Dynamic Squat are all sets done on a parallel box. A three week wave is used using the following sets and reps. Once the 3 weeks cycle is finished, start over.

Week 1 – 10×2 @ 50% Week 2 – 10×2 @ 55% Week 3 – 10×2 @ 60%

5×5 training has become very popular over the past few years. Weight training is a quirky thing as many of the popular methods have actually been around for a long time. Originally developed by Reg Park, the 5×5 method involves doing 5 sets of 5 reps, using the same resistance. That’s the goal. However, if you’ve chosen the proper weight, you won’t be able to do 5 sets of 5, at least not right away. Now the problem though is you will over-train very quickly like this if you are doing too many sets of assistance exercises.
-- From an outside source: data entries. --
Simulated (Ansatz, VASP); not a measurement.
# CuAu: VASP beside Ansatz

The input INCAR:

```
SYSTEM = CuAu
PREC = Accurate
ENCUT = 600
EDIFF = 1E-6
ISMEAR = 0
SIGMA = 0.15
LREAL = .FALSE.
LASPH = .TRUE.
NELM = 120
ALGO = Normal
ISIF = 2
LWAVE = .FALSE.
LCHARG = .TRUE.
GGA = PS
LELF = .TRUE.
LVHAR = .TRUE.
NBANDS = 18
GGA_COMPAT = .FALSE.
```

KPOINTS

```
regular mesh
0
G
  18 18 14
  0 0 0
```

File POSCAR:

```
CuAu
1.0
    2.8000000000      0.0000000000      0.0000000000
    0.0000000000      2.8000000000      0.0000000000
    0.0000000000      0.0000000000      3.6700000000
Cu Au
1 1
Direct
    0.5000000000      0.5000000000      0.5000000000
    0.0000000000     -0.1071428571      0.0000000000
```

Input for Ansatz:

Your training sessions again can be a Monday, Wednesday, Friday or Tuesday, Thursday, Saturday.
Session 1: Squat Session 2: Bench Press Session 3: Deadlift
Note: You may use other exercises for similar movements. Instead of squats, front squats could be substituted.

Typically, if you’ve chosen the correct weight, the workout might look like this:
Set 1: 5×100
Set 2: 4×100
Set 3: 3×100
Set 4: 3×100
Set 5: 2×100

Remember, the goal of doing 5 sets of 5 reps is a hypothetical goal. If you can do 5 sets of 5 right off the bat, the weight you’ve chosen is too light. The important thing is to be focusing on progression while using 5×5 training. Most likely you can hit the first and possible second set for 5 reps. Also feel free to rest 3 minutes between sets.

This 5 x 5 variation is built for lifters that have good, or above average recovery and can be disciplined with their weight progression and know how to pick weights without going too high and inadvertently training to failure. They also need to be precise when calculating their weight increases that are based off percentages. This 5 x 5 succeeds where other fail.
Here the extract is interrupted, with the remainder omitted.